A portion of the Measure T ballot measure in 2018 | Credit: Courtesy County of Santa Barbara Elections Division

This article first appeared at Newsmakers with Jerry Roberts on March 26.

Measure T — the June 2018 ballot measure to regulate and tax cannabis in Santa Barbara County — isn’t working.

Cannabis tax revenues are a small fraction of what they were originally projected to be, as presented in the most recent quarterly update to the Board of Supervisors. When Measure T was placed on the ballot, the campaign on its behalf framed it as a virtual panacea for future county revenue shortfalls.

Supporters and sponsors emphasized the figure of $25 million — the top end of a range of estimates of future annual revenue — as a likely outcome of the measure. County cannabis tax receipts, it was promised, would fund a wide variety of public services.

As stated in the Ballot Argument in support of Measure T, the county’s Cannabis Program would fund “priorities such as the Sheriff’s Department, District Attorney’s office, mental health services, public health and other general services.”

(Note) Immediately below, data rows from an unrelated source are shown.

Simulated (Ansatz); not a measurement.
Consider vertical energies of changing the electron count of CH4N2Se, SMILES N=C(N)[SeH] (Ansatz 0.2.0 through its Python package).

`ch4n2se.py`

How is the program working, now that it’s been almost five years since Measure T passed? Amazingly, current, 2022-23 net cannabis tax revenue is projected to be less than 2 percent of the $25 million figure presented when Measure T was under consideration.

Current year income and expenses for the Cannabis Program were estimated as follows at the March 14, 2023, meeting of the Board of Supervisors:

the March 14, 2023, meeting of the Board of Supervisors:

  • Fiscal Year 2022-23 Cannabis Program Estimated Revenue: $5,779,700
  • Fiscal Year 2022-23 Cannabis Program Estimated Expenses: -$3,144,100 Countywide Enforcement Costs – 1,288,400 CEO – Cannabis Program Administration – 345,000 P&D – Appeals Costs – 147,500 P&D – Cannabis Supervising Planner & Planner 3 – 387,100 TTC – Cannabis Program Admin
  • $5,312,100 Total expenses
  • Bottom line: $5,779,700 minus $5,312,100 = $467,600

The estimated $467,600 net revenue after expenses is 1.87 percent of the much-ballyhooed $25 million forecast.

“Give the government ownership of the Sahara, and in seven years there’d be a shortage of sand,” as my mentor, the late economist Milton Friedman, was fond of saying.

That pesky law of supply and demand. Let’s be blunt: The County Cannabis Program is, in truth, a fiasco.

Not only financially but programmatically, the program has not lived up to its billing. Recall that pro-Measure T ballot argument explained that the Cannabis Program includes an ordinance that establishes “buffer zones around schools, residential neighborhoods and other sensitive areas, and mandates odor controls.”

It is a wholesale understatement to note that not all county residents, taxpayers and non-cannabis businesses agree that these programmatic goals are being met: Currently, there are 13 unique appeals of 11 cannabis projects in the county, 10 of which are on appeal to the County Planning Commission and one of which is on appeal to the Board of Supervisors.

To be sure, not all of the estimated expenses this year of the County Cannabis Program are recurring.

Just under $500,000 of estimated expenses (for appeals and the supervising planner and planner 3 positions) are expected to be one-time.

On the other hand, it is likely there will be new one-time expenses in the future.

In addition, even if the estimated $492,500 of one-time county Cannabis Program expenses were added to the estimated $467,600 of net Cannabis Program revenue this year, this would still total just $960,100 — less than $1 million of net revenue or 3.84% of the over-promised $25 million projected revenue figure (that does not take into account inflation, which should lead to a higher revenue figure at this time than originally expected).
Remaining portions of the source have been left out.